The term self-directed IRA sounds simple enough, right?  Isn’t it about gaining freedom over your own destiny? Well maybe not so simple!  When you call self-directed IRA providers you find many different strategies, restrictions, fees and organizations, all of which seem to claim they have exactly what will suit you.  Sound familiar?  In an industry where it is imperative to rely on experts to guide you through all the tax code, regulations and restrictions, it gets confusing – especially when you get so much conflicting information.

 

So what is a self directed IRA?

Simply put it is “an Individual retirement account that is directed by the IRA owner”.

Here’s the funny thing that I have discovered – most people who think they have a self directed IRA actually don’t.  In fact, most IRA owners are indoctrinated to rely on information provided from the very institution(s) which hold their accounts.  But let’s not be naïve — they don’t have any incentive to send you elsewhere.

Consider these two scenarios:

A – You have a “self-directed IRA” with XYZ Broker Trade and you want to invest in a publicly traded security offered on their platform.  Is this a self-directed IRA? Yes

B – You have a “self-directed IRA” with XYZ Broker Trade and you want to invest in a private company that is not offered on their platform; therefore, you can’t make the investment.  Is this a self-directed IRA? No

In these two scenarios the IRA was ONLY self-directed when you choose to buy from a select list of products offered by the IRA custodian, XYZ Broker Trade.  So why don’t they call it a broker assisted self-directed IRA?  It may not sound as appealing but at least it’s honest.  Sadly most custodians are similar in this regard and it is just easier to hide behind a generic term that doesn’t differentiate between all the different IRA products and providers.

Self-Directed IRA Rules

There are two types of IRA arrangements:  those that are housed with a trustee (IRC 408 (a)) and those that are housed with a custodian (IRC 408 (h)).  The requirements to be an IRA trustee or custodian are basically the same — you must be a bank defined as:

(WARNING TEDIOUS READ AHEAD)

bank or trust company incorporated and doing business under the laws of the United States…..which consists of receiving deposits and making loans and discounts, or of exercising fiduciary powers similar to those permitted to national banks under authority…..having supervision over banking institutions. Such term also means a domestic building and loan association…..an insured credit union (within the meaning of paragraph…..and a corporation which, under the laws of the State of its incorporation, is subject to supervision and examination by the Commissioner of Banking or other officer of such State in charge of the administration…..(whew)

 

Since trustee administered accounts are managed by a trustee, they are not self-directed.  IRA Custodial accounts all have the potential to be a self-directed IRA but, as you can see by my example with XYZ Broker Trade, most IRA custodians merely allow the IRA participant to pick from a list of investments that conform to their business model.

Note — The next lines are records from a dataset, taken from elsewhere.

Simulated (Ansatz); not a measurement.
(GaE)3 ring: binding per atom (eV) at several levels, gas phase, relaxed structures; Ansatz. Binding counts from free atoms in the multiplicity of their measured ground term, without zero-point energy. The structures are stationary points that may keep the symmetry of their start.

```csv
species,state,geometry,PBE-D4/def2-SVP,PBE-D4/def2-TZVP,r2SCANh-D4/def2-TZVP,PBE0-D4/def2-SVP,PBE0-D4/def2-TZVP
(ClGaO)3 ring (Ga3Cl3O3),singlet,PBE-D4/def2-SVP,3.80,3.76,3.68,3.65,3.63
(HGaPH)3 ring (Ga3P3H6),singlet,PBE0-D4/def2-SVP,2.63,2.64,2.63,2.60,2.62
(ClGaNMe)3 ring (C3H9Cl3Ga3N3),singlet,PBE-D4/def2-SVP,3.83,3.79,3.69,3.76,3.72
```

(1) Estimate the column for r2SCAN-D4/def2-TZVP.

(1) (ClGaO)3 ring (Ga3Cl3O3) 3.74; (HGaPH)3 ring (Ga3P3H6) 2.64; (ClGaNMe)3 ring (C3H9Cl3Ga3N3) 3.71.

General IRA rules simply state that an individual cannot continue receiving the tax advantages of an IRA if they: use the account as security for a loan, invest in life insurance and collectibles, or cause the IRA to make a transaction that is “self-dealing” or benefiting a party of interest.  We cover those specific rules more in depth here.  In the most simplistic explanation of IRA rules:  the purpose of an IRA is to save money for retirement, so as long as you stay in line with that purpose you can continue receiving the tax advantages an IRA has to offer.

Surprisingly the rules for an IRA are consolidated to a very small list of disallowed investments/transactions rather than a large list of permissible transactions/investments.  This allows an individual retirement arrangement to be timeless and have the freedom to grow in the ever changing world of investments.

The Illusion

Being in the business of true self-directed IRAs I hear many common misconceptions out there:

You can’t do it, you shouldn’t do it, you’ll get in trouble, that’s frowned upon, the IRS will get you, it’s safer at a bank, you should leave it to the “professionals”, you’ll get taxed, you’ll get red flagged, you can’t touch it, you can’t look at it.

Most of which are double standard statements that are fed from executives in a skyscraper down to bankers and brokers who echo it onto the streets for the general public.  Don’t be naïve, banks and brokerage firms are not interested in YOUR investments – they are in the business of either holding your deposit, or selling you THEIR products.  Relying on fear tactics will only ensure that your IRA stays parked in a shiny expensive building whose sole purpose is to soak up profits — not distribute them.

In a multi TRILLION dollar industry it’s no surprise that IRA providers are found in nearly every town in the United States.  The big players have been around since before ERISA was enacted and their in-your-face “Starbucks/McDonalds” strategy of posting up on every street corner has worked for decades.  This is how trillions of dollars get funneled from Main Street to Wall Street — every time an investment is made, they get paid.  But does this machine make any sense in a self-directed environment, where individuals choose to take control over their own destiny?

The Truth About Self-Directed IRAs

If you actually read them, the rules are not that complicated to understand.  They are not hard to find and they are made available to the public by congress.

Einstein once said “reality is an illusion, albeit a very persistent one”.  The persistence of those who control this multi trillion dollar industry shapes the reality for 99% of IRA holders.  We should all ask ourselves” Am I self-directed?,  Is this my money and am I free to receive the lions share?, Who is taking the risk and who is reaping the rewards?,  Will a stranger really allocate the same amount of time and resources towards my money that I would?

Captain Obvious Says:

A self-directed IRA is not about buying into someone else’s philosophy on savings and investments.  It’s not about picking a custodian who happens to find your particular investment strategy “administratively feasible”.

A self-directed IRA is about individuals exercising their full rights under the law and taking control over their own destiny.

A self-directed IRA is not for everyone, but if you are seeking to gain the benefits and freedom of a self-directed IRA, it should be TRULY self-directed.